I’m a big fan of open-source software for research. For example, R-statistics, Qgis, and Grass GIS are awesome programs. R can do any statistical tests and numerical modeling you can imagine; if there’s not a built-in function you can write one (the beauty of using a programming language over point-and-click statistical programs). Granted, SPSS and Minitab do allow you to write scripts, but the language is less straightforward than R, and matrix-manipulation is easier in R. Same with Grass GIS. Qgis is an amazing substitute for ArcMap, with a beautiful interface. The other benefit of using a programming language for your research is reproducibility. You can save your code, re-run it to generate the same exact tests and figures so that you never forget what you did. Plus, you can share your code as appendices on your paper so that others can read your code to reproduce your results exactly. There is absolute transparency. This can be incredibly important, as noted in a post by Jeremy Fox over at Dynamic Ecology.
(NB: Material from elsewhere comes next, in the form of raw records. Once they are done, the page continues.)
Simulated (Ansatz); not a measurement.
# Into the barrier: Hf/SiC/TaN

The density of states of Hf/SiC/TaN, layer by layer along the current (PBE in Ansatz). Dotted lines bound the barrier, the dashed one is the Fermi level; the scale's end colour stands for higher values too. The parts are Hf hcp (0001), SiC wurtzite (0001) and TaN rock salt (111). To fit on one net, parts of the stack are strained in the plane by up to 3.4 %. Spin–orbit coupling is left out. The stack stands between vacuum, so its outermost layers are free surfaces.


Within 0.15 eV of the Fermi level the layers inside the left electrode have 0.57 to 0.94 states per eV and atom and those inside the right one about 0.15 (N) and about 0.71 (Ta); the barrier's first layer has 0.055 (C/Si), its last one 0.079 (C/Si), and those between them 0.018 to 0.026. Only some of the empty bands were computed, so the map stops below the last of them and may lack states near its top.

However, as wonderful as R is, there are things R does not do well. Symbolic math is one of them (R CAN do it, but I find the commands clunky). However, the Python programming language (which is a high-level language that can be used to make stand-alone software) has excellent modules (like R packages) for matrix manipulations and symbolic math. Although I’m still new to it, I dare say that Python’s mathematical package is near as complete as MATLAB (at least for my uses). In fact, Python’s numerical packages are widely used in physics, astronomy, and bioinformatics.

Python makes use of three main modules for math: scipy, numpy, and sympy. Scipy and Numpy together make Python a powerful MATLAB-esque program, while Sympy adds capabilities for symbolic math. Matplotlib (and by association Pylab) provide excellent graphing capabilities. Another benefit is that the language is similar to (but not identical to) R, so that transitioning should be easy. R does have a python-language interface package, but it is slow and you still need to learn Python. So why not just run Python directly. Additionally, Spyder provides an excellent RStudio-esque IDE for Python (although I think it’s Mac only). **UPDATE: Spyder apparently works on both Windows and Linux. My bad. **

I can’t walk you through the installation of Python and its modules (there’s a huge amount of material already available, and if you use a Mac, I highly recommend the MacPorts installation route). But I can show you what it can do. I developed a Python script to model Lotka-Volterra competition equations. Here’s the annotated script with the figure output, just as a demonstration of the capabilities of Python’s symbolic math package Sympy as an excellent complement to R’s highly advanced numerical techniques. Interested folks can look up Intro to Python material to get a handle on the language, although if you know R, it should be easy enough to figure out. Same goes for those of you familiar with MATLAB. The biggest difference is that when you import a module, you need to type the module name (or nickname if you use ‘as’) before the command so that Python knows where to look for the command. (NOTE: I’ve verified all of Python Sympy’s results with MATLAB. Although they give different equations in the output, they’re identical albeit with some algebraic manipulation).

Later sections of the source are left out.